The Need for Modular Data Science Solutions

Usman Kamran

Prior knowledge:
No previous knowledge expected

Summary

Data science solutions have an evolving scope. Modularity needs to be inherent in both the development process and the delivery process in order for data science projects to translate into scalable enterprise-ready solutions. This talk will delineate how to accelerate adoption of data science solutions into the development pipeline through piecewise, iterative development.

Description

Data science projects often start off as experiments. In order to develop a solution, the problem needs to, naturally, be scoped and clearly defined. A gap, however, exists between the development of data science experiments and their ultimate translation into enterprise-ready applications, capable of delivering insights. Integral to bridging the gap between data science projects and product delivery is the need for modular, sustainable development. Starting from the first line of code written, data scientists need to be thinking of how this code could eventually translate into a well-defined product that can return business value. Thinking modularly and adopting an API-first methodology early reduces the need for data science projects to be reworked once projects are passed on to development teams. Great data scientists think sustainably and naturally gravitate towards excellent development practices. Efficient data science solutions are easily parlayed into backend-ready code. By adopting a forward-facing mindset, data scientists can save their company months of time needed to rework their solution into a business-ready application.

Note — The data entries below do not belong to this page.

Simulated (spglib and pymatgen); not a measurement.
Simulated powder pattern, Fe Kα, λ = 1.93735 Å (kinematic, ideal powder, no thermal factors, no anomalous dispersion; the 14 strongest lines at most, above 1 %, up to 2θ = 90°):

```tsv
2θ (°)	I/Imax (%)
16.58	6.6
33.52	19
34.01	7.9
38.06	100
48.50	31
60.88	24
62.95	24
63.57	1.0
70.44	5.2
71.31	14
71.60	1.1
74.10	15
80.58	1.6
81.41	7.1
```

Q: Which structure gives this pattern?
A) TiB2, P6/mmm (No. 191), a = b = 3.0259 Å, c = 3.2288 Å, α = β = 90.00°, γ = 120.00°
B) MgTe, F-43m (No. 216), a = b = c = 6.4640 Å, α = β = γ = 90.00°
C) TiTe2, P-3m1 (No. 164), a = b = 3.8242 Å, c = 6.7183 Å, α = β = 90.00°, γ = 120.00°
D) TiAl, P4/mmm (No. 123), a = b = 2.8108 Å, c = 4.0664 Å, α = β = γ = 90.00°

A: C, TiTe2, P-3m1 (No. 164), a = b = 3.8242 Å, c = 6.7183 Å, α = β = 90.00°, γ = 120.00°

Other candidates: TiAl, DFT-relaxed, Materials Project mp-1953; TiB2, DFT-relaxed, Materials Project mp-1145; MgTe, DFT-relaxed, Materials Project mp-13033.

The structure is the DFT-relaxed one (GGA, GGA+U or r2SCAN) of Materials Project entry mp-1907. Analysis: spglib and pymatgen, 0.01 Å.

There are three major keys to developing a scalable, sustainable data science solution: developing reusable code, making parallelizability a priority, and thinking about the infrastructure early. Firstly, functions are your friends! It is important to split code up into constituent pieces to avoid the need to redo work. Having a single function that can fit into a number of use-cases prevents long, messy Jupyter notebooks that, whilst being functional, are impractical and inefficient to utilize. Breaking down code into its constituent pieces helps solidify its impact both in the current project and future projects to come.

Secondly, for solutions that may require big data solutions, use parallelizable development approaches. This involves incorporating Python’s multiprocessing library, utilizing Dask, and venturing into the world of Scala and Spark. In a world where multi-core engines are increasing prevalent, it is imperative to use the parallelizability of the compute available. Code that can be multi-threaded can enable a multi-fold increase in efficiency in data processing. This expedites scalability and wide-scale user adoption. Think big early! Parallelizable code can be scaled up efficiently and has wide-ranging use-cases. Single-threaded development limits the scope of the project early.

Lastly, infrastructure is an important consideration to make early in the development of a data science project. Of note is the utilization of Docker containers to modularize the deployment of ready-to-deploy code. Containers can harness the use of scalable infrastructure, such as Kubernetes. With scalable compute on-hand, data scientists can quickly test their solutions on increasingly large datasets; thereby garnering a concrete proof of concept prior to translating the solution into a market-ready application. With the code having been modularized into containers and a scalable infrastructure already in place, stakeholders on the business front can also acquire an early understanding of the financial overhead required for the eventual adoption of the data science solution into an application. This practice can provide a quicker estimation of the financial viability of a project early on, allowing for time to evaluate the profitability of the solution prior to further investment.

In summary, modularizable code saves time, expedites development, enhances adoptability, and can enable successful, profitable data science solutions. Learning how to do develop efficient code starts with a modular mindset. By working smarter, you can make your data work harder for you!